Shooting Water: A Memoir of Second Chances, Family, and Filmmaking
Devyani Saltzman
272 pages, Hardcover
ISBN: 1557047111
ISBN13:
Language: English
Publish: April 17, 2006
This debut memoir, an intimate story of second chances, love and redemption, spans three continents and four countries, as a daughter rekindles her relationship with her filmmaker mother during the production of Water , Deepa Mehta’s most controversial movie.
Introducing a new literary voice, Shooting Water recounts Devyani Saltzman’s remarkable story of reconnecting with her mother, international award-winning filmmaker Deepa Mehta. When Devyani was eleven, her parents divorced, and the courts required her to choose which parent to live with. She chose to live with her father in Toronto and then spent the next eight years navigating between two religions (Hinduism and Judaism), two cultures (Indian and Canadian), two traditions and two people—belonging to both and to neither at once.

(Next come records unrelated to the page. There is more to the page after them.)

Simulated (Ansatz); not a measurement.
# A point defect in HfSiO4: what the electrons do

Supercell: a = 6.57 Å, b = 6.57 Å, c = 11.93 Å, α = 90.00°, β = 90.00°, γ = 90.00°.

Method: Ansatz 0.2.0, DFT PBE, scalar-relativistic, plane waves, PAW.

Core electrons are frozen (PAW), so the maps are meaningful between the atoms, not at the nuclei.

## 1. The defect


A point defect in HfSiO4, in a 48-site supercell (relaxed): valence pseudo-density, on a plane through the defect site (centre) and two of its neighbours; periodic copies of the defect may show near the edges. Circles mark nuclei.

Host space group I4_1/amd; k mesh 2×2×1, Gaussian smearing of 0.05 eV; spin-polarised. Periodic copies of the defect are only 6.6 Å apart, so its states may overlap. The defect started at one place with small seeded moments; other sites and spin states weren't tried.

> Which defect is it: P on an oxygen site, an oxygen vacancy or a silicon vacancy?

In late 1999, at the age of nineteen, Devyani was invited by her mother to join her in the holy city of Benares, India, to work on Water, the final installment in Mehta’s acclaimed Elements trilogy (which started with Fire and Earth ). After only a week of shooting, Water became the target of a series of politically motivated attacks. The movie was shut down. Devyani went off to Oxford and, then, three years later rejoined her mother when production resumed in Sri Lanka. What began as a journey to heal deep wounds from the past turned into a five-year odyssey to complete the film.
Transformative and inspiring, Shooting Water chronicles Saltzman’s life-changing experience in India, the struggle to produce a film, and, through that struggle, the emergence of a deeper love between mother and daughter. 16 b/w photographs.